Seeing the Bedhaya dancers turn up in this cast, forsaking that sublimely modulated style for this deliberately limited range of motion, brought an extra dimension to the play “Kelaswara Palakrama” (Kelaswara’s Wedding). Drama denied in Bedhaya turned to fluidity denied in Golek Menak.

Full of battles, “Kelaswara Palakrama” contained an extended fight scene between the title character (danced by Dyah Kustiyanti) and a Chinese princess (Retno Nooryastuti) that managed to superbly balance refined female lyricism and martial arts bravado. In addition, Nooryastuti’s swooping exit after collapsing in death (looking back twice at the man she’d loved) demonstrated that intense emotion need not always be distilled in Javanese dance theater.

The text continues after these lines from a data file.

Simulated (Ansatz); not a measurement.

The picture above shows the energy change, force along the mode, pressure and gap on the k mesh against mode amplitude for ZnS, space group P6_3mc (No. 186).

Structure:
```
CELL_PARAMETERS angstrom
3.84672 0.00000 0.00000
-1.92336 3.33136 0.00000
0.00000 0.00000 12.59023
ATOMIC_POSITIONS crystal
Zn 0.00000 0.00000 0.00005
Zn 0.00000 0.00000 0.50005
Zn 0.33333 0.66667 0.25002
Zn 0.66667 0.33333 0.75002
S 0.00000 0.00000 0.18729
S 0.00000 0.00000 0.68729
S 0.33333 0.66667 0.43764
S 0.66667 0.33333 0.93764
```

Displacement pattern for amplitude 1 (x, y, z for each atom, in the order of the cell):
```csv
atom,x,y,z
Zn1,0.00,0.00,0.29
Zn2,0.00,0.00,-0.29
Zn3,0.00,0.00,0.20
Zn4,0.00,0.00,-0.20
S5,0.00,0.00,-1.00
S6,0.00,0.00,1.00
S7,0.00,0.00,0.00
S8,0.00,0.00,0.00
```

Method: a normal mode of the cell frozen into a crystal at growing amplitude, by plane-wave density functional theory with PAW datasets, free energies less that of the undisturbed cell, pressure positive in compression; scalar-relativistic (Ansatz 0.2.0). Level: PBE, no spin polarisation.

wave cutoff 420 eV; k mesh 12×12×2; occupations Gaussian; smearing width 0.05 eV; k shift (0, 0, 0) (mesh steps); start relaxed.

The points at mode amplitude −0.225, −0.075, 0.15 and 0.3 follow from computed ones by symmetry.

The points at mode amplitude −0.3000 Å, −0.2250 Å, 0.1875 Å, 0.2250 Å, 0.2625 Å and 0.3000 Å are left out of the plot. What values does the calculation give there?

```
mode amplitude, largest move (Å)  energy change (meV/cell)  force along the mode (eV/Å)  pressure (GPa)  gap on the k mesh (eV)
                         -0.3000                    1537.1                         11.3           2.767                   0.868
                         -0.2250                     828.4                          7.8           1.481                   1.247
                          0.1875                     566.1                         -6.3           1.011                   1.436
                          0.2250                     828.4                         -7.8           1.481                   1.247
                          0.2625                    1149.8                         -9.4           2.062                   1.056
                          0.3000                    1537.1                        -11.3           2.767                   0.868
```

Unfortunately, the Arboretum’s wide open spaces severely compromised a potential glory of the “Court Art of Java” experience: the deep, sweet tone of the sacred gamelan (percussion orchestra), “Kyai Madukusuma” (Nectar of the Flower) and “Kyai Madumurti” (Nectar Incarnate). Music formed a constant collaborative presence throughout the performance, but even non-experts could sense something missing.

Not only did the amplified singing become unduly prominent on Friday, but some of the instruments vanished entirely from hearing and others made a dry, distant or tinny sound.

Surely a sound engineer somewhere in Southern California can rescue the distinguished Jogjakarta musicians and their audiences from this calamity.